Turkey on Tuesday urged Islamic countries to review their ties with Israel and said it would call an extraordinary summit of the world’s main pan-Islamic body after dozens of Palestinians were killed by Israeli fire on the Gaza border.
Ankara has reacted with fury to the killing on Monday of 59 Palestinians in clashes and protests, on the same day as the United States formally moved its embassy in Israel to Jerusalem from Tel Aviv in defiance of international outrage.
“Islamic countries should without fail review their relations with Israel,” Turkish Prime Minister Binali Yildirim told his ruling party in parliament. “The Islamic world should move as one, with one voice, against this massacre,” he added.

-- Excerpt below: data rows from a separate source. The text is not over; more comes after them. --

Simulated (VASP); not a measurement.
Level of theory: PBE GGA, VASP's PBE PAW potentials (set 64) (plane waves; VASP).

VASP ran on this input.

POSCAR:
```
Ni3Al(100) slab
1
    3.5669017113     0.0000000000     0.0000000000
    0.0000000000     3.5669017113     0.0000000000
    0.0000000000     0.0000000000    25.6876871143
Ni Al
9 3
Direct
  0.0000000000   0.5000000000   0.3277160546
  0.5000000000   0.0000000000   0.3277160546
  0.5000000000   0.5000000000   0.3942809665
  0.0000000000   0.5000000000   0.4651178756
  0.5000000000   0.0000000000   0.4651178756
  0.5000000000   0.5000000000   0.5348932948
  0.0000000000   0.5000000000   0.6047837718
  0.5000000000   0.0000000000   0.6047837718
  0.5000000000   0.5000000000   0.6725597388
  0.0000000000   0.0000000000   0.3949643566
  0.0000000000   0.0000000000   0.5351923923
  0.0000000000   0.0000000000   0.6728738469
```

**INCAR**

Yildirim said that Turkey had called an “extraordinary summit” of the Organization of Islamic Cooperation (OIC) on Friday. Turkish President Recep Tayyip Erdogan currently holds the rotating chairmanship of the body.
It was not immediately clear what format the meeting would take or who might attend.
A Turkish foreign ministry official, who asked not to be named, said there was to be “a summit in Istanbul on Friday.”
Yildirim said that after the summit at 3:00 p.m. a giant rally would be held at the vast Yenikapi meeting area in Istanbul under the slogan of “Stop the Oppression” to express solidarity with the Palestinians. “This has nothing to do with party politics. This is to show solidarity, brotherhood and togetherness,” he said. “The Islamic world should move as one, with one voice, against this massacre,” added Yildirim.
Erdogan regards himself as a champion of the Palestinian cause and last year hosted an OIC summit in Istanbul to denounce U.S. President Donald Trump’s decision to recognize Jerusalem as Israel’s capital.
The summit declared East Jerusalem—which the international community regards as annexed by Israel—“as the capital of the State of Palestine” and urged the world to follow suit.
However, Turkey also maintains full trade and diplomatic links with the Jewish state after a 2016 reconciliation deal ended a dispute over the deadly storming of a Turkish ship by Israeli commandos. Ankara on Monday said it was recalling its ambassadors to the United States and Israel for consultations in the wake of the events.